In order to understand Vector, you must first understand the fundamental concepts. The following concepts are ordered progressively, starting with the individual unit of data (events) and broadening all the way to Vector’s deployment models (pipelines).


Events represent the individual units of data in Vector.


A log event is a generic key/value representation of an event.


A metric event represents a numerical operation performed on a time series. Vector’s metric events are fully interoperable.


Component is the generic term for sources, transforms, and sinks. Components ingest, transform, and route events. You compose components to create topologies.


Vector wouldn’t be very useful if it couldn’t ingest data. A source defines where Vector should pull data from, or how it should receive data pushed to it. A topology can have any number of sources, and as they ingest data they proceed to normalize it into events (see the next section). This sets the stage for easy and consistent processing of your data. Examples of sources include file, syslog, statsd, and stdin.
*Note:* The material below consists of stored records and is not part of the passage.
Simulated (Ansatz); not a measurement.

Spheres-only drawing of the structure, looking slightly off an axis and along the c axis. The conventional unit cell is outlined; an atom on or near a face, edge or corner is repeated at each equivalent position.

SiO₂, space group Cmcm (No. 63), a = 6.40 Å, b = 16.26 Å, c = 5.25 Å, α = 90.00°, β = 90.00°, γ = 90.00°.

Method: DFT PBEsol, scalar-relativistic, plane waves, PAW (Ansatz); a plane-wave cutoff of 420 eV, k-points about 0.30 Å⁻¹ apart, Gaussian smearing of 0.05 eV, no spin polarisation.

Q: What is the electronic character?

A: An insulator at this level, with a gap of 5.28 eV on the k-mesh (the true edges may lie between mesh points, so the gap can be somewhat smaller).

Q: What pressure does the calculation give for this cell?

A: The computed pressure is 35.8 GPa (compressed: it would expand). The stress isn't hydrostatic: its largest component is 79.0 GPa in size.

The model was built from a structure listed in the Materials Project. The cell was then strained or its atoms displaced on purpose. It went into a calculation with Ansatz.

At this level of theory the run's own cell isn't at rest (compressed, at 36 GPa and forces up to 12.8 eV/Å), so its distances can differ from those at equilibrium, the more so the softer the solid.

A transform is responsible for mutating events as they are transported by Vector. This might involve parsing, filtering, sampling, or aggregating. You can have any number of transforms in your pipeline and how they are composed is up to you.


A sink is a destination for events. Each sink’s design and transmission method is dictated by the downstream service it interacts with. The socket sink, for example, streams individual events, while the aws_s3 sink buffers and flushes data.


A pipeline is a directed acyclic graph of components. Each component is a node in the graph with directed edges. Data must flow in one direction, from sources to sinks. Components can produce zero or more events.


A role is a deployment role that Vector fills in order to create end-to-end pipelines.


The agent role is designed for deploying Vector to the edge, typically for data collection.


The aggregator role is designed to collect and process data from multiple upstream sources. These upstream sources could be other Vector agents or non-Vector agents such as Syslog-ng.


A topology is the end result of deploying Vector into your infrastructure. A topology may be as simple as deploying Vector as an agent, or it may be as complex as deploying Vector as an agent and routing data through multiple Vector aggregators.